“This whole Hadoop thing is really catching on,” says Matt Pfeil, Co-Founder and VP of Customer Solutions for DataStax, the company behind the productization of Apache Cassandra. Cassandra, Pfeil explained in an interview in the SiliconAngle Cube at Hadoop Summit 2012, is the real-time NoSQL database system for high availability, multi-location, online processing. DataStax has integrated Hadoop, Hbase and other portions of the Hadoop stack into Cassandra and just announced DataStax Enterprise 2.1, which adds Apache Mahaut.
“Like many of the companies in Big Data, we are seeing hypergrowth,” he said. The company now has more than 50 employees and 200 customer accounts and just added Prosper Capital to its board. It is selling into multiple verticals from Netflix, which manages 55 clusters with a team of three people, to several Wall Street firms that use it to capture ticker data in real time.
“Unlike a lot of Hadoop distributions, our advantage is operational simplicity and no single point of failure,” he says. “Cassandra only has one kind of node, and its architecture supports workload isolation among nodes, so one application running against a data set does not impact the performance of another running on the same data set on another node.”
It also is designed to run on inexpensive generic infrastructure, keeping costs lower. And it has no geographic or distance limits, so it can run on nodes in different geographies worldwide. Its query language resembles SQL, making adoption easier.
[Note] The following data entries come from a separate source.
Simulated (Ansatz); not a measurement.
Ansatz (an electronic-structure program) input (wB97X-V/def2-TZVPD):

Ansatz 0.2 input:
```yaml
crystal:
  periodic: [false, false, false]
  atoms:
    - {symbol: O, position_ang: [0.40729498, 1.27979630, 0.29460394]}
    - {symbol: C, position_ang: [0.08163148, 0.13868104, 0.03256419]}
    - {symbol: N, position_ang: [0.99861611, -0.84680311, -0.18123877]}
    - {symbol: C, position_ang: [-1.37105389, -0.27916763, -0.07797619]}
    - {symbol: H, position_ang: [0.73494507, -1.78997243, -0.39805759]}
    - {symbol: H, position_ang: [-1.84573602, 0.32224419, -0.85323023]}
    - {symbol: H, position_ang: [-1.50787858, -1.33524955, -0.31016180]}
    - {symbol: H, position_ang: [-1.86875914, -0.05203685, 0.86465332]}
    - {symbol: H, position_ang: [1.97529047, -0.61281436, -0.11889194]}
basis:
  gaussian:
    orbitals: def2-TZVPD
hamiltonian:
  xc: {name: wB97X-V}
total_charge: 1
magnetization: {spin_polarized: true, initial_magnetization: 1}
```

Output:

“Two years ago I ran a meeting of users where the most common question was, ‘What is this Hadoop thing?’ Today the most common question is, ‘What makes you different from other Big Data companies?’” he said. “My gut feeling is that every company in the Fortune 500 has at least one Hadoop or NoSQL project going, and users expect these technologies to help their business. They have read too many success stories not to.”